The WWF has reinvented its 40-year-old newsletter as a mainstream lifestyle magazine that it hopes will engage supporters more effectively.
"We knew the newsletter had been due for a change for some time," says product manager Victoria Meier, who has been involved in the development of the new publication. "When we asked our readers, we discovered that although they didn't dislike the old newsletter, they weren't very inspired and, in some cases, they weren't really reading it."
WWF Action is a major change of direction for the charity. It is printed on glossier paper, published three times a year instead of quarterly and is a more compact size, slightly smaller than A4.
"We wanted something that stood out from the norm and was reader-friendly," says Meier. "This size can be popped in a bag easily and is a lot more wieldy than our previous A3 format. We were also conscious of the successful trend of the broadsheets and consumer magazines such as Marie Claire moving to smaller sizes."
But the biggest difference lies in the content. The first issue of WWF Action includes a celebrity feature, reportage and comment.
Meier says: "We didn't want it just to be a mouthpiece for the WWF. We have a much wider brief.
"We know from our research that our supporters want to hear voices from the field; that's what really excites them.

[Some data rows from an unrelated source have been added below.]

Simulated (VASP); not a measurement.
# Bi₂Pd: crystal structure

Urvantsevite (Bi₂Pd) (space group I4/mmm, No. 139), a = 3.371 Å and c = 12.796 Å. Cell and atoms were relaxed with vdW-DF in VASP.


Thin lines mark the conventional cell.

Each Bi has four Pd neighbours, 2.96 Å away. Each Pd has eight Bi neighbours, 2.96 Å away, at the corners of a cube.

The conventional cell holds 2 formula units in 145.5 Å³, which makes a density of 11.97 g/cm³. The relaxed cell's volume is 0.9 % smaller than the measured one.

"We also plan to feature commentators who are not from WWF but are experts on their relevant subjects, so they have some credibility.
"It's also our plan to in-clude more contentious articles that will elicit stronger responses."
Much of the editorial content of the magazine is produced by WWF employees, but editor-in-chief Mark Jones is from Cedar Communications.
Meier says: "We were keen to have an outside influence and Cedar Communications put in a strong pitch."
Meier refuses to reveal how much the magazine costs to produce, but says WWF wanted a product that was cost-effective and a valid investment.
The charity intends to recruit a copywriter for WWF Action, who will also write for other divisions of the organisation.
The redesign of the newsletter is part of an overall drive to encourage greater involvement from supporters. WWF is also reviewing all the products it sends to members.
"Clearly there's a need to inspire people," says Meier. "We need to get people on board from the word go."